However, Rose underlined that the major factors would be the dollar's loss in values and inflation. "The primary driving force behind gains in the precious metals market are a devaluing US dollar, inflation, and other federal government monetary policies."
Meanwhile, Yahoo Finance reported that the Kitco News survey showed that gold prices could break out in 2023 to hit a record $2,100 per ounce. The survey also silver could rise as much as 50 percent in the year.
Some weeks ago, analysts at Saxo Bank said gold could hit a whopping $3,000 in 2023. Although most analysts do not believe such a stratospheric rise is possible, Saxo analysts said the elevated levels of inflation in the foreseeable future is a potent factor.
According to them, the markets will finally discover that inflation is set 'to remain ablaze for the foreseeable future', while a full reopening in China will cause a huge jump in the demand for the commodity. "The yellow metal is said to be additionally supported by the rising global liquidity and "geopolitical backdrop of an increasing war economy mentality," they said.

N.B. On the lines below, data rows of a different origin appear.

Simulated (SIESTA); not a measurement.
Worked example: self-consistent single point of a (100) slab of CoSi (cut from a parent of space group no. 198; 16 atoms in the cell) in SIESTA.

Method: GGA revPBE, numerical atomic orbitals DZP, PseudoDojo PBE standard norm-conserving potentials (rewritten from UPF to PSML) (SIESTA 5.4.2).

End of Consolidation Period
Avi Gilburt of ElliottWaveTrader puts a more modest projection forward. According to him, gold is likely to zoom past $2,000. According to him the conditions are ripe for a gold rally after what he calls a two-year consolidation period that just got over. "Back in August of 2020, we hit the top of the third wave. From then, until we hit the low back in early November of this year, we basically had a two-year consolidation in a fourth wave. We are now preparing to rocket higher in a fifth wave," he said, according to Yahoo Finance.